Preventing School Violence: NJ Event Teams Educators With Officers
School violence cannot be avoided entirely, but through a conscious effort from school staff and law enforcement, today's students can be safer than in the past. That was the focus of a lengthy conference Tuesday at Rutgers University, featuring presentations from the U.S. Secret Service.
Educators and other school faculty were invited to the event, which focused on identifying students who might pose a risk of violence, as well as effective intervention strategies.
The conference was hosted partly by the New Jersey Office of Homeland Security and Preparedness.
"We have seen, over the past several years, tragic events take place at schools which are supposed to be safe havens for our children to learn and to grow," said OHSP Director Christopher Rodriguez. "Parents, teachers and administrators really need to be involved because the best gift that we can give our community is to allow our children to grow and learn in a safe environment."
Among the speakers was Carl Agnelli, acting special agent in charge for the U.S. Secret Service Newark Field Office, who said catastrophic events can occur simply because of a lack of communication.
"In most of these cases, the individuals that committed these crimes have told somebody they were going to commit these crimes ahead of time," Agnelli said in a conversation with Townsquare Media. "If somebody knows something, they need to get that message out there so we can cut it off before it happens."
A number of "concerning behaviors" have been posted on the agency's web site:
- Expressions of hopelessness
- Knowledge of drug use
- Suicidal gestures or statements
- Threats of violence
According to Agnelli, students have done a better job notifying school staff of a potential problem with a peer.
"In the past, it wasn't cool necessarily to tell on somebody," he said. "But I think we're getting to a point where students understand that bad things can happen."
The agency's web site promoted the use of a "Comprehensive Prevention Plan" in schools, based on a climate of respect and trust and maintaining a threat assessment team. The plan also emphasized the importance of fostering relationships with law enforcement.

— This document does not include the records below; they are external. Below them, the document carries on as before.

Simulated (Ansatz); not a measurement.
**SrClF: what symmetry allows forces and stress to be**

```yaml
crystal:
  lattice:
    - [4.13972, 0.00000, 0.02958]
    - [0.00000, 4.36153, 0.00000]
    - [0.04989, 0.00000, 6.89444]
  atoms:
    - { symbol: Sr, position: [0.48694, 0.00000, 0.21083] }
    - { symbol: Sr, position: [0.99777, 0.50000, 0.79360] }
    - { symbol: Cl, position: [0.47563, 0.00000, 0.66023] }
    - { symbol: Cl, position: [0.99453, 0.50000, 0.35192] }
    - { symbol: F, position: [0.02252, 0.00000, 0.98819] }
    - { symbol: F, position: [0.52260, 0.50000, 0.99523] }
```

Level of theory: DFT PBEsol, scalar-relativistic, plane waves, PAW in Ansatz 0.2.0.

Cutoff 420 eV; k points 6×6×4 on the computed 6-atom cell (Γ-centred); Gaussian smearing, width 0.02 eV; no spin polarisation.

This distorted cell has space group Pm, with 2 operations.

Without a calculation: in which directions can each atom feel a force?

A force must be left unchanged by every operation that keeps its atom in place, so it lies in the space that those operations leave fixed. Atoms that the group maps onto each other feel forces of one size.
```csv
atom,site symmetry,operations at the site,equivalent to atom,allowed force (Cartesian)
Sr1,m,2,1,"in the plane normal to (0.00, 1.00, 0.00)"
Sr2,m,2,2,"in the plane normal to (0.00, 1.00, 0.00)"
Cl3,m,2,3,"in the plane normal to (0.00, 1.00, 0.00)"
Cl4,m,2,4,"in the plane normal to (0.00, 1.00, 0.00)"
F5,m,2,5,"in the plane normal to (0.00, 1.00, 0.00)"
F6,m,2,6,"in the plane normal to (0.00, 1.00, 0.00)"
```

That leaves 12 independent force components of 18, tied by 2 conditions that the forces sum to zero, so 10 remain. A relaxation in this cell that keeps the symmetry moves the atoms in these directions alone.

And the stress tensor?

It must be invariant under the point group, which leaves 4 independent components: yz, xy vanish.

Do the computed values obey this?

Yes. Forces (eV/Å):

"It's extremely important that we focus on understanding the motivations, the indicators, the ability to detect and then the ability to contain," said Dr. Cliff Lacey, head of the Rutgers Institute for Emergency Preparedness and Homeland Security, which also hosted the conference. "If you can predict early enough, you can do early interventions that actually prevent."
Rodriguez noted the state's School Security Task Force is in the process of creating its final report on steps that New Jersey schools can take to better protect their students.